Every once in awhile an opportunity comes along that you realize is truly a once-in-a-lifetime opportunity. I recently had one of those and thought I’d share what I learned with you. That opportunity was to view the lock at McNary Dam when it was completely empty of water.
Normally, even during normal lock operations, the lock is not open for tours except for a twice annual Open House. GW and I have been to one of those and it’s interesting to see the lock from the walkways at the top. Prior to 9/11 the dams were pretty much open any time for tours. That changed and now they only have two times a year when they’re open.

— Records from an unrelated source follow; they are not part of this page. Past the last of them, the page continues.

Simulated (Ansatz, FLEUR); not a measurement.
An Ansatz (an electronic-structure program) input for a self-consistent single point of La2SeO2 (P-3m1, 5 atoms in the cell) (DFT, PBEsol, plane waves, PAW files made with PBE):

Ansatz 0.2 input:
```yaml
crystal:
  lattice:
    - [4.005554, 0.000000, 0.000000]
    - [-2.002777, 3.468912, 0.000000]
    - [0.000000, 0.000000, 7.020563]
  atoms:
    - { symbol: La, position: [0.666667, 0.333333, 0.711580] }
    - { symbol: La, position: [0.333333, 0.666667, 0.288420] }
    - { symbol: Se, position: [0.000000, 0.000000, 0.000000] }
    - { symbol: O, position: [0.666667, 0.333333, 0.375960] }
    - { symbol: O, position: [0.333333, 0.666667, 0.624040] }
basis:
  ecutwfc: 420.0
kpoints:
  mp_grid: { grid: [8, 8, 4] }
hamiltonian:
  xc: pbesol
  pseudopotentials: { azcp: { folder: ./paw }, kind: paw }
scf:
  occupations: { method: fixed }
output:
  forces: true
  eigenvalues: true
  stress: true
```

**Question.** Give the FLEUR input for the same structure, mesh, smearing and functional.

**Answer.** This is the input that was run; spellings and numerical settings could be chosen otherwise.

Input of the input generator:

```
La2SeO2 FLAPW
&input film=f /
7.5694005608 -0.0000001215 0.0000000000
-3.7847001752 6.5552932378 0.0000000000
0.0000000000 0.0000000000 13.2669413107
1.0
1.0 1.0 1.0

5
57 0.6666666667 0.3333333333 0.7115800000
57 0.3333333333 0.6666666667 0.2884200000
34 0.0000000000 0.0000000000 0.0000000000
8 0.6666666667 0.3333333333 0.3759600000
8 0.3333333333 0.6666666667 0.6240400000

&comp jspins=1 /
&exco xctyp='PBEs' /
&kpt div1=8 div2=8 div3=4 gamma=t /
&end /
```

However, it’s extremely rare (read that as “unheard of”) for a civilian to get a chance to see the lock when it’s been drained for maintenance. They do a major maintenance on the lock that includes draining it about every third or fourth year. When that happens the lock is closed to all navigation, and it usually takes about a 4-5 weeks for the maintenance to be completed.
I suppose I should step back a bit and explain how this all came about. I have a long time friend who works at McNary Dam as an administrator. He’s in charge of their apprentice program, an ongoing program that turns out journey-level people trained in the various crafts needed at the dams. I ran into this friend a while back and we got talking about the upcoming maintenance and the lock closure. I asked him if it would be possible to get a tour of the lock when it was empty. He said he’d never heard of that happening but he’d look into it.
He did whatever it took to make it happen and on May 13 (Friday the 13th) he gave me a tour of the lock. The photos I have were taken in areas where I’d been given permission to take pics. There were some areas (the room where all the turbines that generate power are located) where no photos are allowed, and I respected that.
So you can see what the area I’m talking about looks like, here’s a Google Earth shot of McNary.
Before we started the tour I had to be fitted with a hard hat. Apparently they don’t know how hard headed most boaters are, and me in particular.
So here’s what we saw that you don’t normally see at the bottom of the lock. With the water removed, we could actually look down and see the bedrock at the bottom. This is the bottom of what used to be the river, though I’d guess it’s been ground down to be pretty flat. When the lock has water in it, this flat area usually has about 15’-18’ of water above that bedrock.
This shot looks west toward the downstream end of the lock.
Those rectangular shape structures on the bottom are baffles and are used to diffuse the flow of water into the locks. The water comes into the lock without the use of any pumps, just the water pressure from the upstream side of the lock. The “tainter” valves are opened, the water comes in and is diffused by the baffles and fills the lock. The water comes in and fills the lock to the point where the water level inside the lock is the same as the level upstream from the lock.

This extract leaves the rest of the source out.